Analysis Basics Flashcards
What do you use to visualize the distribution or spread of a variable?
- Histogram
- Box plot
What do you do to understand the distribution?
Examine the “measured of central tendency”. This refers to describing the “middle” of the data by getting the mean, median, and mode.
A simple average based on adding together all of the values in the sample set and then dividing the total by the number of samples.
Mean
The value in the middle of the range of all of the sample values.
Median
The most commonly occurring value in the sample set
Mode
This refers to a tie for the most common value.
Bimodal or Multimodal
It refers to the data that we have on hand.
Samples
It refers to all the data that we can collect.
Population
Which function is used to estimate the distribution of a variable for the full population?
Probability Density Function (PDF)
What type of distribution has the mean and mode at the center and symmetric tail?
Normal Distribution
What type of distribution has the “bell shape” characteristic?
Normal Distribution
It refers to a tendency to select certain types of values more frequently than others, in a way that misrepresents the underlying population, or ‘real world’.
Bias
What are the things to remember when examining real world data?
- Check for missing values and badly recorded data
- Consider removal of obvious outliers
- Consider what real-world factors might affect your analysis and consider if your dataset size is large enough to handle this
- Check for biased raw data and consider your options to fix this, if found
It is a value that lies significantly outside the range of the rest of the distribution.
Outlier
Which type of distribution has the mass of the data on the left side of the distribution, creating a long tail to the right because of the values at the extreme high end, which pull the mean to the right.
Right skewed
How do you measure variability (variance) in the data?
- Range
- Variance
- Standard Deviation
This refers to the difference between the maximum and minimum. There’s no built-in function for this, but it’s easy to calculate using the min and max functions.
Range
This refers to the average of the squared difference from the mean. You can use the built-in var function to find this.
Variance
This refers to the square root of the variance. You can use the built-in std function to find this.
Standard Deviation
It is a built-in method of the DataFrame object that returns the main descriptive statistics for all numeric columns.
df.describe()
When comparing numeric variables, how do you deal with numeric data in different scales?
Normalize the data
It is a technique that distributes the values proportionally on a scale of 0 to 1.
MinMax scaling
This indicates the strength of the relationship between variables.
Correlation
Values above 0 indicate a positive correlation (high values of one variable tend to coincide with high values of the other), while values below 0 indicate a negative correlation (high values of one variable tend to coincide with low values of the other).

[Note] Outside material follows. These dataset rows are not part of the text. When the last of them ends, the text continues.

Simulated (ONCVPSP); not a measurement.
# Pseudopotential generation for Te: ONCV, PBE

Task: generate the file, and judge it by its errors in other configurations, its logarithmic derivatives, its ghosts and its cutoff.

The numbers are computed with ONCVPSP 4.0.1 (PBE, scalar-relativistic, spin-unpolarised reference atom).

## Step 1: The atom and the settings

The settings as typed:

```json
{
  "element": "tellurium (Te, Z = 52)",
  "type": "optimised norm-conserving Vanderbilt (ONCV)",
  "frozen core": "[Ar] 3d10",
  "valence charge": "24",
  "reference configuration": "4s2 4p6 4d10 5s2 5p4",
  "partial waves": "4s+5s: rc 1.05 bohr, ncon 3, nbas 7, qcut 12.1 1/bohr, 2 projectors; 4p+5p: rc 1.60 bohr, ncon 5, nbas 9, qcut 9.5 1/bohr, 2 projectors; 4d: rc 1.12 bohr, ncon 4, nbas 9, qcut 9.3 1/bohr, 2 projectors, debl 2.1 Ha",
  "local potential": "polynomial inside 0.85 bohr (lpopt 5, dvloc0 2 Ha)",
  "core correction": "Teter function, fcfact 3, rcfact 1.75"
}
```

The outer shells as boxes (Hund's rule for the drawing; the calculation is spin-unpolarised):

What do you use to visualize the correlation between two numeric variables?
- Scatter plot
2.
It is added to a scatter plot that shows the general trend in the data.
Regression line (line of best fit)
What is the slope-intercept form of a linear equation?
y = mx + b
Where:
- y and x are the coordinate variables
- m is the slope of the line
- b is the y-intercept (where the line goes through the axis)
It is the line that gives us the lowest value for the sum of the squared errors
Least Squares Regression
This returns (among other things) the coefficients you need for the slope equation: slope (m) and intercept (b) based on a given pair of variable samples you want to compare.
linregress method